Cities Turn to Software to Predict When Police Will Go Rogue

Joshua Brustein

16 Jul 2020, 06:47 AM IST

(Bloomberg) -- There are no easy fixes for the Minneapolis Police Department. State lawmakers tried and failed last month to come up with a reform plan after four officers were charged in the death of George Floyd, an unarmed Black man; the city council is proceeding with a proposal to dismantle the department altogether.

Last month Police Chief Medaria Arradondo outlined his own ideas for change, which included working with an obscure technology firm named Benchmark Analytics. The company takes the idea of predictive policing—which uses algorithms to forecast where crimes will occur or who will commit them—and turns it on its head, using a computer model to predict which officers are most likely to be involved in misconduct.

Benchmark’s system feeds data— citizen complaints, which cops hold second jobs, who’s been called to traumatic situations such as domestic abuse or suicide prevention— through a computer model that ranks each officer according to their perceived risk score. In a recent demo conducted via video, Chief Executive Officer Ron Huberman showed off a series of slick dashboards enabling departments to compare cops and units within a department, as well as analyze officers on specific attributes, such as how proficient they are at de-escalating confrontation.

It’s not clear Minneapolis will ever use such dashboards; the city’s deal with Benchmark stalled after an initial plan to pay for it fell through. But even if Benchmark doesn’t move ahead in Minneapolis, it’s doing so elsewhere. Huberman says the company has signed up 70 law enforcement agencies over the last three years, all of whom will be using the company’s technology within 12 months. Nashville, which began working with Benchmark in 2018, will officially launch its system, called First Sign, in late July.

Huberman, who spent almost a decade at the Chicago Police Department before moving into leadership roles in city government, doesn’t blame systemic policy failures or training for the violent police encounters that have sparked a nationwide reckoning. In his view, police violence is mostly the result of a small number of officers he describes as “malevolent actors” and “bad apples.” The main challenge is identifying them before anything goes wrong. “And I can tell you from the data,” he says, “that this is really a knowable thing.”

Cities Turn to Software to Predict When Police Will Go Rogue

But Benchmark’s technology, based on a program by the University of Chicago’s Center for Data Science and Public Policy, faces significant challenges. Its success depends on the quality of data from the police departments, which can vary widely. The company’s progress has been halting even in precincts that have signed on, and it has struggled to follow through on its promises, according to people familiar with its technology.

Even if the kinks are worked out, there’s no consensus that what American policing needs most is a new technical tool. The last decade has seen waves of innovation, from elaborate surveillance systems to automated decision-making. But cities have begun to ban the police use of technologies like facial recognition and predictive policing over concerns about their efficacy and fairness. Meanwhile, the most prominent use of technology for police accountability— body cameras—has shown mixed results, in part because of uneven practices about when officers turn them on.
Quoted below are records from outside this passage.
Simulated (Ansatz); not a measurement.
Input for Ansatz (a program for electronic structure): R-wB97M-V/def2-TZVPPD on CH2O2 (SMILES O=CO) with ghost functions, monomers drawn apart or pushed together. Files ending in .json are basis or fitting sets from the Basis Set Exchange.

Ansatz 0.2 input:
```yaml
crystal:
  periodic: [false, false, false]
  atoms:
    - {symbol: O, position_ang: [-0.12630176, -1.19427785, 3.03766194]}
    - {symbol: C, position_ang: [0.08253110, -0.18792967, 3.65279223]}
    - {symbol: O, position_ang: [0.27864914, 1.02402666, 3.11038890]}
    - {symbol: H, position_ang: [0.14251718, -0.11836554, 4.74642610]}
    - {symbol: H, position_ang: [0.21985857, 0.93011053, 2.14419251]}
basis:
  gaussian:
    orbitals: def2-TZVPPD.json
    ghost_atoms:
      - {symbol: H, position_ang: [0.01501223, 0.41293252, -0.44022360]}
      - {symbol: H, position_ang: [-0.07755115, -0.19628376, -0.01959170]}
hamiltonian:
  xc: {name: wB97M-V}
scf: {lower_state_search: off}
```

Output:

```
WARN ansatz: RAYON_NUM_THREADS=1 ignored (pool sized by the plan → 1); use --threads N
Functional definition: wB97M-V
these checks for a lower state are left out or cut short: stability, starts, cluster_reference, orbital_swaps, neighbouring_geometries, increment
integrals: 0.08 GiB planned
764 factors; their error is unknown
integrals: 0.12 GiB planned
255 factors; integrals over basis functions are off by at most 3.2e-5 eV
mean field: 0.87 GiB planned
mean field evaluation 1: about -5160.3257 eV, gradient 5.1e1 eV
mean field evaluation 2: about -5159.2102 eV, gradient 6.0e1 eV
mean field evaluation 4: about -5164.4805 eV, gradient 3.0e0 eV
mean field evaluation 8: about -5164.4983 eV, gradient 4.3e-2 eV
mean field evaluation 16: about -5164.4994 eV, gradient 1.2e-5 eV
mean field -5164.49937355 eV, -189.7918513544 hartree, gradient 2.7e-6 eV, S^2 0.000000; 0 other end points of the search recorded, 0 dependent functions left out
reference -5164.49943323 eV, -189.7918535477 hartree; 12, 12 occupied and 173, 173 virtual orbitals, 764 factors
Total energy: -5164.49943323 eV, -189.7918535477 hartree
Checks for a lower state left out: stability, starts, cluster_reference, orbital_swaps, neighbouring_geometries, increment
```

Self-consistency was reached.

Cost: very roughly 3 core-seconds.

Andrew Ferguson, a law professor at American University and author of The Rise of Big Data Policing, says that during moments of controversy there’s always a spike in enthusiasm for new tools, but they don’t usually make much of a difference. “When you don’t trust people, you try to trust data,” he says. “There is a market for companies to sell the hope of police accountability, even if they can’t sell actual police accountability.”

Police departments have been developing methods to anticipate potentially problematic officers since the early 1970s. Most forces now have some form of the personnel-tracking programs usually known as early intervention systems. They’re often as simple as flagging any officer associated with a certain number of complaints or use-of-force reports, and they’re widely regarded as ineffective. Police departments have periodically experimented with more advanced systems as well, such as a 1990s-era effort in Chicago called “Brainmaker.” They haven’t stuck.

Researchers at the University of Chicago built an early intervention system as part of the Obama-era Police Data Initiative, started in the wake of the 2014 police killing of Michael Brown in Ferguson, Missouri. Most departments weren’t producing the kind of data necessary to make the system work, said Rayid Ghani, then-director of the university’s Data Science for Social Good program, who was in charge of the project. Its primary partner was the Charlotte-Mecklenburg Police Department, an un-unionized force of just under 2,000 officers. The CMPD is technologically advanced by police standards, and had its own tech staff to help implement the bespoke system.

The department and the researchers set up a way to continuously monitor and analyze 1,100 different factors for each officer, then rank them against one another based on their perceived risk score. According to a study conducted by the university and the department using historical data, the system produced up to 50% fewer false positives—where it flagged officers who ended up not being involved in adverse incidents—than CMPD’s previous system. It also identified between 10% and 20% more true positives.

The CMPD’s tool went live in late 2017. Every month since then Mark Santaniello, a police captain, receives a list of the officers whose risk scores are in the top five percent. He then decides what to do with that information. “I apply some reason to it,” Santaniello says. He often passes information on to the supervisors of officers who have been flagged.

CMPD takes pains not to describe the program as a way to punish officers, and the specific officers it flags remain private. Because the model simply provides department officials with information to use as they see fit, there’s no way to attribute any specific decisions to the technology itself. The rank and file have had few objections, according to Mark Michalec, head of the local Fraternal Order of Police. “The trust issue is always there,” he wrote in an email. “But for the most part I think officers are in favor of it.”

Benchmark licensed the University of Chicago’s technology in 2018, and set out to make its own changes to the computer model, and transform what was effectively an academic experiment into into a commercial product.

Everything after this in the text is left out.